Beulah
Cryptography Researcher
Who are you, what do you work on, and how are you funded?
I'm Beulah Evanjalin, a math and cryptography enthusiast working on Nested MuSig2, which is an advanced multi-signature scheme for Bitcoin. I'm funded by a one-year grant from both Second and Vora, with mentorship from Jesse Posner at Vora.
What areas do you specialize in and what is your day-to-day like?
My work sits at the intersection of cryptography and Bitcoin infrastructure. I'm implementing Nested MuSig2 in the secp256k1-zkp library and drafting a BIP for it. The core idea is that MuSig2 lets you combine multiple public keys into a single aggregated key. The nested version takes that further; you can aggregate keys, then aggregate those aggregated keys again, and keep going. What you end up with on-chain is a single Taproot key that looks completely ordinary. Nobody can tell whether it's one person, a 3-of-5 setup, or a multi-device configuration. All that internal structure is completely private.
Why does this matter? Think about something like Ark, where an operator server needs to sign collaboratively across multiple machines in different locations. Today, that server holds one master key, which is a single point of failure. Nested MuSig lets you split that key across machines securely, and the user on the other side experiences none of that complexity. That's the kind of improvement I find genuinely exciting. Serious security gains with zero added friction for users.
Day-to-day, I'm reading through research papers, digging into the algorithm and workings, writing and testing code, and meeting weekly with Jesse to go over the hard parts. Implementing the nested case is non-trivial, so a lot of my time goes into really understanding why things work, not just making them work.
What was your entrypoint into bitcoin open-source software (BOSS)? What is your background and how did you get started?

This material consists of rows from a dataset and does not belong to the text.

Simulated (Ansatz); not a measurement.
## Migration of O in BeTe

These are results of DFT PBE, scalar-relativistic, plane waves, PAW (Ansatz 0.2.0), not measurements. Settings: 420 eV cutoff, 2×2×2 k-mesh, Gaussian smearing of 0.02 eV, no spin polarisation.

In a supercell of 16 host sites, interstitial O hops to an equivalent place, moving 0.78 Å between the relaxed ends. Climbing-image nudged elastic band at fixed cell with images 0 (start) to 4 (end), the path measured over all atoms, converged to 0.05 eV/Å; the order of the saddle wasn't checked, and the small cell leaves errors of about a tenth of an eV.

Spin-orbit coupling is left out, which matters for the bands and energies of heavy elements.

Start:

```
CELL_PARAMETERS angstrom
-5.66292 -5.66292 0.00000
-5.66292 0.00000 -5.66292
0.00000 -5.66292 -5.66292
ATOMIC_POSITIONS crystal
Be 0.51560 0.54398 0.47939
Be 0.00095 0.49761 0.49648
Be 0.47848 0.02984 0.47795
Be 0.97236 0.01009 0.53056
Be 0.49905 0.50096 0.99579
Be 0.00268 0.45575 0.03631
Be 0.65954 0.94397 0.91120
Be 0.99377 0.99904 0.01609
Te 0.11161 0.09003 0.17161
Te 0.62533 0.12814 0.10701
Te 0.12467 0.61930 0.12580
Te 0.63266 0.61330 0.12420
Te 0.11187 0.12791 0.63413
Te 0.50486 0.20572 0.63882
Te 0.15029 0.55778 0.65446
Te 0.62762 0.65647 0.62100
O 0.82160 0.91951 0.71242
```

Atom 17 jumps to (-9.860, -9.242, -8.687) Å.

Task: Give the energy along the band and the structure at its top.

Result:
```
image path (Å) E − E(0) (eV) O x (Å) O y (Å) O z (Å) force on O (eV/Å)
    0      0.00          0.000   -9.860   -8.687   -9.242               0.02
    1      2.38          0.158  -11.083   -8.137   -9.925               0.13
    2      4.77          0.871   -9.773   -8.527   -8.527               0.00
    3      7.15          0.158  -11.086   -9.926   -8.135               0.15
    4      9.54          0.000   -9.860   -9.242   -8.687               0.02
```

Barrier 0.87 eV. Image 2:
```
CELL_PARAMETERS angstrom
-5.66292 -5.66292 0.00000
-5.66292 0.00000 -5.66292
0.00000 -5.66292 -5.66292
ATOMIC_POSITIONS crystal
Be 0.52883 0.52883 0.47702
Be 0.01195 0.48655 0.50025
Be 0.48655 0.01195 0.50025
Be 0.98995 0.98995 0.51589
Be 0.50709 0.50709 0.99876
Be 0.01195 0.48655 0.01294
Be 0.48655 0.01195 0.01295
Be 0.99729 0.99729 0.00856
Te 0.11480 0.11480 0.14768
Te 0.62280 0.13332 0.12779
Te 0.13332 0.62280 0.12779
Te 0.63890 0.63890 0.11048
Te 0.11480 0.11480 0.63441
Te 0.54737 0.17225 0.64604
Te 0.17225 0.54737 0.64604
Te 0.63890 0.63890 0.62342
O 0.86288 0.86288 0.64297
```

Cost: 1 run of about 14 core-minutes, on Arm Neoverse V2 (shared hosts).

My background is in mathematics. I did my undergrad in math and my master's in computer science. So when I first encountered Bitcoin, what grabbed me wasn't the price or the narrative. It was the construction. Elliptic curve cryptography, hash functions, Schnorr signatures, and many. I wanted to understand all of it from first principles. I was working as a backend developer at the time, typical API work, fixing production issues, keeping things running. It paid the bills but wasn't where my heart was. So I started spending evenings and weekends going deeper into cryptography. Eventually, I found Chaincode Labs' Bitcoin open-source program, which was the real turning point. I got to contribute to the secp256k1 library and work on FROST, and that experience made it clear this was the direction I wanted to go.
What has the journey been like to get to where you are now? How did you get funded for the first time?
For a long time, I was learning mostly through self-study, figuring things out as I went, but without much structure or feedback. I didn't know how to measure whether I was on the right track or what to focus on next. The BOSS Challenge changed that. It was intense and demanding in a way that was genuinely useful, because it forced me to produce real work and get real feedback, not just accumulate knowledge privately.
The funding came out of that momentum. I had been contributing to secp256k1-zkp and building a relationship with Jesse through the mentorship. When Second and Vora saw the work and recognized that nested MuSig was something both Bark and Vora's Lightning implementation needed, everything fell into place.
What is your favorite thing about working in BOSS (bitcoin open-source software)?
The fact that what I build belongs to everyone. When this implementation lands in secp256k1-zkp, any Bitcoin project can use it, not just the ones funding me. That feels meaningfully different from building a feature for one company's product. Also, it's the community. I'm not someone who naturally dominates discussions; I'm more of a listener. But in this space, that actually works in your favour. The conversations happening on Delving Bitcoin, in pull request reviews, in mailing groups, in mentorship sessions... they're dense, technical, and genuinely worth paying attention to.
What are some of the unique challenges of working in BOSS? What are things that may sound unexpected to people outside of the ecosystem?
Autonomy is both the best and the hardest part. Nobody is handing you a ticket and saying, "build this by Friday." You have to develop your own judgment about what's technically sound, what's worth pursuing, and what's ready to share. That's a skill in itself, and it takes time to build.
Something that genuinely surprised me is how much of the work is communication. You're writing BIPs, posting on Bitcoin groups, explaining your reasoning in pull request reviews, and writing documentation. The implementation is only part of it. If you can't articulate why your approach is correct and why it matters, the work doesn't land the way it should.
How is this different from other jobs you have had?
In my previous roles, the feedback loops and the goals were fast: ship the feature, fix the bug, keep the system running. But here, I might spend weeks deep in a research paper before writing a single line of code, and that's not only acceptable; it's necessary. It's also the first time I feel like my mathematical background is genuinely being used.